Page MenuHomePhabricator

Run WDCM (non-productionized) updates
Closed, ResolvedPublic


Run WDCM Engine updates manually until T171258 is resolved.

Reporting back on the updates here.

This ticket will remain opened until T171258 is resolved.

Event Timeline


Believe it or not, but with the new setup of the stat1004, stat1005, and stat10006 statboxes, we cannot update the WDCM even manually!

Please see T181094. I need a machine that can do all of these: R, Apache Sqoop, beeline, and mySQL to access the MariaDB replicas. And currently I don't seem to have such a machine at my disposal.

The setup that we've needed on stat1004 was kindly provided by @Ottomata today.

I'm currently running the WDCM update sqoop step there.

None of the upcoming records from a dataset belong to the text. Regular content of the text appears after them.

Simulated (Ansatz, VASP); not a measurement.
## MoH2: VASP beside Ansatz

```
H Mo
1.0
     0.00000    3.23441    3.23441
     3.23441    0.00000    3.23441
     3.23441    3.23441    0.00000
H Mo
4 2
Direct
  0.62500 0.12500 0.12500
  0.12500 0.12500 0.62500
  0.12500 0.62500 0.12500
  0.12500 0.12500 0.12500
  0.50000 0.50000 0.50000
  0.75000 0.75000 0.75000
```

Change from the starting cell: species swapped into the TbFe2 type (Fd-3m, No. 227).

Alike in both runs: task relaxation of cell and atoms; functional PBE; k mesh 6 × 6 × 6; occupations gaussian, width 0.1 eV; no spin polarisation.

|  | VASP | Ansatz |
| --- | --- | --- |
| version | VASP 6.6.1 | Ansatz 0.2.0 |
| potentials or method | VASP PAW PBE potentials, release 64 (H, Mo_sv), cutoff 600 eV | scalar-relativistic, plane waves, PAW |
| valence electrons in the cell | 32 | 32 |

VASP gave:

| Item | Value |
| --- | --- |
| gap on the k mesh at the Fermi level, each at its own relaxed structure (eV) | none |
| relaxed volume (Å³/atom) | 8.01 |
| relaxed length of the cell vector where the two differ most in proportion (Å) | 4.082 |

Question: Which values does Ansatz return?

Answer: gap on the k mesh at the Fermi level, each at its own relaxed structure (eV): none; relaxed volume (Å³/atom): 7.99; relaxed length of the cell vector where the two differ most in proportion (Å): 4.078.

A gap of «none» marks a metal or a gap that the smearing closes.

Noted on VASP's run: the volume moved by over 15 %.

  • Sqoop phase completed from stat1004
  • Preparing and running the search and pre-process phase from stat1005 now
  • re-run Search and Pre-process phases from stat1005 now (see: T174896#3787409)
  • November 29: this is taking more than expected (the engine scripts needed a lot of debugging because they've been previously re-designed for production, and are now being run manually again; however, that is a minor problem, while the major reason for the delay is that we work with much more data now).
  • Expected update: if everything goes fine, and I predict that it will, on December 1. we will have a fresh update of the WDCM Dashboards, and then we begin with the regular monthly update cycle. The scripts will be run in their non-productionized version until the production problems in running automated users (analytics-wmde, for example) on the statboxes are resolved.
  • Pre-processing (Hadoop) completed, machine learning phase running.
  • Machine learning phase completed, transfer to Labs

@Lydia_Pintscher @Tobi_WMDE_SW @Jan_Dittrich @Addshore

  • WDCM update is online
  • WDCM now works with 31,269,756 Wikidata items, more than twice more than before
  • VERY GOOD NEWS: The interpretability of semantic models has improved drastically thanks to the increase in the number of items processed
  • We have learned something important: there are many influential Wikidata items that are not hierarchically structured through the "subclass of" relation(s) P279
  • Regular monthly updates will be provided in the beginning of every month as of now
  • @Lydia_Pintscher New items will be added gradually as T174896 progresses
  • @Lydia_Pintscher There's still some immediate work in relation to T174896 to be done, for example it turns out that Architecture Structures are always Geographical Objects
  • @Lydia_Pintscher Info on the current update displays in the upper right corner as soon as the dashboards load
  • @Jan_Dittrich your suggestions on the visualizations will be incorporated, didn't yet have enough time to do it
  • @Jan_Dittrich the dashboard headers are re-designed as suggested
  • @Addshore I will get in touch in respect to puppetization on Labs, since we have to wait for T171258#3777474 to be able to puppetize on the statboxes.
  • @Addshore @Lydia_Pintscher I will get in touch with the Analytics to ask for making data available via HTTP from stat1005, sync the update with Labs, and run the whole thing on cron from my user account on the statboxes - until we can puppetize on the statboxes.
  • Optimization is very tedious T180891 - it will take me some time

I think that would be all for now.

  • T181871 is now opened in order to sync the Labs component of the WDCM with the updates on the statboxes run from my user account.
  • We have a new update online 12/04/2017, where in line with T174896#3802768 Architectural Structure is now removed from Geographical Objects.
  • Next dilemma: should we remove the timezone concepts (UTC_something) from Geographical Objects and introduce a separate Timezone taxon in our WDCM Taxonomy? From the viewpoint of system pragmatics, this could furthermore improve the interpretability of the semantic topic models. @Lydia_Pintscher
  • I will keep this ticket opened until the review of WDCM public datasets T181871 is finished, then
  • the WDCM update will be fully automated from cron in production and synced with (hopefully, until then) puppetized Labs WDCM Dashboards.
  • T181871 is resolved; we can publish the WDCM data from stat1005
  • Syncing w. Labs starts now. The plan is to have a fully automated, synced test WDCM update performed no later then mid-December
  • As of January 2018 WDCM should run regular, semi-productionized (i.e. productionized on Labs, but running as goransm user's script on the statboxes) updates monthly

Test-run with:

  • defensive programming against HS2 too many open connections type of WDCM failure;
  • everything to /srv/published-datasets/wdcm from stat1005, where it will be available to Labs;
  • no DOM objects being built in the XML parse step from SPARQL result set.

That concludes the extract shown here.